Added visualization for beat finder

2023-04-29 23:48:26 +02:00 · 2023-04-29 23:48:26 +02:00 · 77dfe01f0c
parent abab50528b
commit 77dfe01f0c
1 changed files with 147 additions and 31 deletions
--- a/scripts/riffusion.py
+++ b/scripts/riffusion.py
@ -5,7 +5,7 @@ import io
 import typing as T
 import os
 import numpy as np
-from PIL import Image
+from PIL import Image, ImageDraw
 from scipy.io import wavfile
 import torch
 import torchaudio
@ -344,16 +344,11 @@ def convert_audio(
    crop_width: int,
    rhythm:int,
    band_start: float,
-    band_end: float,
+    band_length: float,
    threshold_offset: float,
    ignore_range: float) -> None:

-    images = []
-
-    globs = map(lambda x: x.strip(), file_regex.split(","))
-
-    for g in globs:
-        images.extend(glob.glob(os.path.join(image_dir, g)))
+    images = get_image(file_regex, image_dir)

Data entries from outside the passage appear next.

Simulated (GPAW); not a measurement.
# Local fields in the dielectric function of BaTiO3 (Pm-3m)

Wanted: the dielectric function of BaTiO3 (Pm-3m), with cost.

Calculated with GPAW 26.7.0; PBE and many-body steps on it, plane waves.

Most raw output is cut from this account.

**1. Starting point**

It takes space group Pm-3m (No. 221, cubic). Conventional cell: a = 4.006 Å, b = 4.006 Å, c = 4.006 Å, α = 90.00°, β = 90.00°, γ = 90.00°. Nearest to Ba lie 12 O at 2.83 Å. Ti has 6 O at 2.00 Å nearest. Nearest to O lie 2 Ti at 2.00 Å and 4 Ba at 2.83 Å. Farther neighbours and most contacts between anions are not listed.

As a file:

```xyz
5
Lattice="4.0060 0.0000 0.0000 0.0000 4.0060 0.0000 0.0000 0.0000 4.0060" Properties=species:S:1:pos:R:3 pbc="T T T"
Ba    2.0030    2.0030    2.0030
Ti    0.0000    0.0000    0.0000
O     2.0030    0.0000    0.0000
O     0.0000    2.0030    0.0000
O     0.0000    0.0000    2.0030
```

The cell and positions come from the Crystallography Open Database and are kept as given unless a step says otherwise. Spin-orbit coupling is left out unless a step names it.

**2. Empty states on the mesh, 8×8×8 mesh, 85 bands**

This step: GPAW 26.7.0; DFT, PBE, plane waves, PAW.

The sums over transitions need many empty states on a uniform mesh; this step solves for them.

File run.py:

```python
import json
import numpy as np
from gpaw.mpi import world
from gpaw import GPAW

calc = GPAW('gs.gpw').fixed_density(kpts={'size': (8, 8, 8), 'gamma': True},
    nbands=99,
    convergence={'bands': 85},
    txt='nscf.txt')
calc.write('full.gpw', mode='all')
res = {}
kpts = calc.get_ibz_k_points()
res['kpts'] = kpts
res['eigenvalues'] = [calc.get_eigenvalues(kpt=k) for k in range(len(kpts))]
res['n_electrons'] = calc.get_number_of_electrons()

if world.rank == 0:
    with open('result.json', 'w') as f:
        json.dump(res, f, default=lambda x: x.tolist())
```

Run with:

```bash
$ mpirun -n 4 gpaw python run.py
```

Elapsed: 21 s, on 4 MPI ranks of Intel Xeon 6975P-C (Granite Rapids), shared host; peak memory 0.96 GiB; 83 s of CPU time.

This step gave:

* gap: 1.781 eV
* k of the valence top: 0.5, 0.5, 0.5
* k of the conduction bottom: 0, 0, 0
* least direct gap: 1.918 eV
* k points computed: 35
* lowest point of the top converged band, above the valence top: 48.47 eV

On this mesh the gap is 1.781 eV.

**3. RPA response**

    print(f"Found {len(images)} images in {image_dir}, pattern {file_regex}")
    output_files = []
@ -363,13 +358,12 @@ def convert_audio(
        if crop_method == "Fixed":
            width = crop_width
        elif crop_method.startswith("Beat Finder") and (not crop_method.endswith("(Once)") or i == 0):
-            width = find_cutoff(image_file, rhythm, band_start, band_end, threshold_offset, ignore_range)
+            width = find_cutoff(image_file, rhythm, band_start, band_length, threshold_offset, ignore_range)["cutoff"]
            print("Cutoff found at:", width)
        
        output_files.append(convert_audio_image(image, image_file, image_dir, width))

    if join_images and len(output_files) > 1:
-        output_files.sort()
        data = []
        outfile = os.path.join(
            image_dir,
@ -387,26 +381,100 @@ def convert_audio(

    print(f"Converted {len(images)} images to audio")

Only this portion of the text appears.